World no. 1 and four-time Rome champion Novak Djokovic reached the third round at Foro Italico, beating Salvatore Caruso 6-3, 6-2 in an hour and 24 minutes. It was the 28th victory of the season from 29 encounters for the Serb, bouncing back after the first default in a career in New York.
Novak lost seven points in five service games in the opening set to settle into a fine rhythm, facing no break points and stealing Caruso's serve once for a 6-3. The Italian netted a forehand in the first game, holding at 15 in game two with a service winner to level the score at 1-1 and put himself on the scoreboard.
Djokovic held after two deuces with an unreturned serve for 2-1, followed by Caruso's backhand winner that kept him on the positive side. Novak sprayed two forehand errors in the sixth game to waste break opportunities, holding at 15 with a service winner in the next one and delivering a break at 30 following a forehand error from Salvatore to forge a 5-3 advantage.
Serving for the set, the Serb landed a forehand winner in game nine to wrap up the first part of the encounter in 39 minutes, hoping for more of the same in set number two. Caruso landed an ace down the T line at the beginning of the second set for a hold after deuce, having to work much harder at 1-1 and cracking under pressure to push Djokovic in front.

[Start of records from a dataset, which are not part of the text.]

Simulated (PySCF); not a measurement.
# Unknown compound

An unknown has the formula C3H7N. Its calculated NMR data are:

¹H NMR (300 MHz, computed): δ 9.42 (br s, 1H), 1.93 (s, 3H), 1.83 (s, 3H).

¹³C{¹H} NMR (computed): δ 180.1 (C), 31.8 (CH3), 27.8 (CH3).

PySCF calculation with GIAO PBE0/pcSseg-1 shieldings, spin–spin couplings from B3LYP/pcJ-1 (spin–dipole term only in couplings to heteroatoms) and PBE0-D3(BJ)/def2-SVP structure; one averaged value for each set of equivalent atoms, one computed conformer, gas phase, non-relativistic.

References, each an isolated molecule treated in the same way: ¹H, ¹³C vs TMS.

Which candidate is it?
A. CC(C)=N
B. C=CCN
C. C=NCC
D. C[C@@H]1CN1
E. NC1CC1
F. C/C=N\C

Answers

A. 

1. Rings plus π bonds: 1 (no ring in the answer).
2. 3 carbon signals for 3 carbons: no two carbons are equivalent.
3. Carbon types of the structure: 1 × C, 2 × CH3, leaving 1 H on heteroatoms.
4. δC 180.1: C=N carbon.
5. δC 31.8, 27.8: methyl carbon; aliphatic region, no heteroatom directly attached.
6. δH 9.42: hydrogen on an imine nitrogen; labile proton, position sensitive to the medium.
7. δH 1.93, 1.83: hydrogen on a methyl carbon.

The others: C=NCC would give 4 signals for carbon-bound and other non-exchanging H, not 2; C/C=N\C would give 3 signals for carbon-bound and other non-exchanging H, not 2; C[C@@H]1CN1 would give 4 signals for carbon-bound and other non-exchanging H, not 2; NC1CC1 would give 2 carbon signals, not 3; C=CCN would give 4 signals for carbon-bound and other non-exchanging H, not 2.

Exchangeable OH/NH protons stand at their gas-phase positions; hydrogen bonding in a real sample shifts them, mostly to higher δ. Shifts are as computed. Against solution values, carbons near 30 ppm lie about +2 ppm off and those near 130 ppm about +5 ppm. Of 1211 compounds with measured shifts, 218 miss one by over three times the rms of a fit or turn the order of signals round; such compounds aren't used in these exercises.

Novak earned four break chances, converting the last one with a forehand winner to seal the game after almost 12 minutes. World no. 1 confirmed the break, and they both held at love in games five and six. Salvatore netted a backhand to hand another break for Djokovic, who sealed the deal in the eighth game to advance into the last 16.
Asked about the US Open, Novak said he didn't feel comfortable for the next four or five days, thinking about the incident but leaving it behind once he stepped on the clay and started practice sessions ahead of Rome.
Novak Djokovic feels positive vibes again after the US Open setback.
"The winning start in Rome can't bring back my happiness; I'm drawing positive feelings from outside the world of tennis as well, and they are not related to my wins or losses.
I never did anything like that New York incident before, and I had some ups and downs mentally for the next four or five days. After that, I started to practice on clay in Rome and already felt better, waiting for the first match at Foro Italico and positive energy.
I felt comfortable playing against Caruso; it was a good test for me. I controlled the scoreboard, and I'm pleased with the way I played in the crucial moments. My serve worked well, and the movement was on a high level. Everything went well, and I'm pleased.
Salvatore is a tricky opponent on clay, and I had to deserve the win. I had to step in, which I did. Pablo Carreno Busta and I didn't finish that US Open match, but I don't consider myself unbeaten. I don't pay attention to that anymore, looking forward to the challenges on clay in Rome and Paris," Novak Djokovic said.